Idea: Simplified TEMPEST-shielded unit (speculative proposal)

Tim May timcmay at got.net
Sun Dec 14 21:22:13 PST 2003


On Dec 14, 2003, at 8:33 PM, Thomas Shaddack wrote:

> TEMPEST shielding is fairly esoteric (at least for non-EM-specialists)
> field. But potentially could be made easier by simplifying the problem.
>
> If we won't want to shield the user interface (eg. we want just a
> cryptographic processor), we may put the device into a solid metal case
> without holes, battery-powered, with the seams in the case covered with
> eg. adhesive copper tape. The input and output can be mediated by 
> fibers,
> whose ports can be the only holes, fraction of millimeter in diameter,
> carefully shielded, in the otherwise seamless well-grounded box. There 
> are
> potential cooling problems, as there are no ventilation holes in the
> enclosure; this can be alleviated by using one side of the box as a 
> large
> passive cooler, eventually with an externally mounted fan with separate
> power supply. If magnetic shielding is required as well, the box could 
> be
> made of permalloy or other material with similar magnetic properties.
>
> I am not sure how to shield a display. Maybe taking an LCD, bolting it 
> on
> the shielded box, and cover it with a fine wire mesh and possibly
> metalized glass? Using LCD with high response time of the individual
> pixels also dramatically reduces the value of eventual optical 
> emissions.

I worked inside a Faraday cage in a physic lab for several months. And, 
later, I did experiments in and around Faraday cages. Shielding is 
fairly easy to measure. (Using portable radios and televisions, or even 
using the Software-Defined Radio as a low-cost spectrum analyzer.)

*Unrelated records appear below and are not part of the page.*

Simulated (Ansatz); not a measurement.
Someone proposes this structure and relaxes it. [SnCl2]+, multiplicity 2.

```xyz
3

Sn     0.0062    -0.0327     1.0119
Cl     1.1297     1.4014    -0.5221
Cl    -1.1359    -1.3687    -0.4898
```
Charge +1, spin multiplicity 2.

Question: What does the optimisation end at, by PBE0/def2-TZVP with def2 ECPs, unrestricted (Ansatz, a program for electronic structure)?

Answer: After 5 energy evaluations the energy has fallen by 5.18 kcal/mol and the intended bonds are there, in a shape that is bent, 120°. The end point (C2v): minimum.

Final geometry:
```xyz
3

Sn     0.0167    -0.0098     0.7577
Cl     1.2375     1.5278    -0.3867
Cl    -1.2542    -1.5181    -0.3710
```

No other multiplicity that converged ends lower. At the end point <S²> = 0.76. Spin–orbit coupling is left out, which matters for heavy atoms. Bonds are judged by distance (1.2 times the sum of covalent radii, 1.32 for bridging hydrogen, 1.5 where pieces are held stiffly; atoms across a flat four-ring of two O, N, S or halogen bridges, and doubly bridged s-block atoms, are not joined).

My advice? Skip all of the nonsense about building special laptops or 
computers and special displays with mesh grids over the displays. Those 
who are _casually_ interested will not replace their existing Mac 
Powerbooks or Dell laptops with this metal box monster.

Instead, devise a metal mesh bag that one climbs into to use whichever 
laptop is of interest. To reduce costs, most of the bag can be 
metallized fabric that is not mesh, with only part of it being mesh, 
for breathability. (Perhaps the head region, to minimize claustrophobia 
and to allow audio and visual communication with others nearby.)

I would imagine a durable-enough metallized fabric bag could be 
constructed for under a few hundred dollars, which is surely cheaper 
for most to use than designing a custom laptop or desktop.

Or consider heads-up LCD glasses. These have been available for PCs and 
gamers for a few years (longer in more experimental forms, of course, 
dating back to the VR days of the late 80s). Sony has had a couple of 
models, and so have others. Some have video resolutions (PAL, NTSC), 
some have VGA resolutions. Perfectly adequate for displaying crypto 
results and requesting input.

These very probably radiate little. But of course a lightweight hood, a 
la the above mesh bag, would drop the emissions by some other goodly 
amount of dB. Experiments necessary, of course.

Interface to a laptop or PC could be as you described it, with shielded 
cables. Or just use a small PC (Poqet, etc.) and move the keyboard and 
CPU under the draped hood. Leakage out the bottom, hence the earlier 
proposal for a full bag, like a sleeping bag.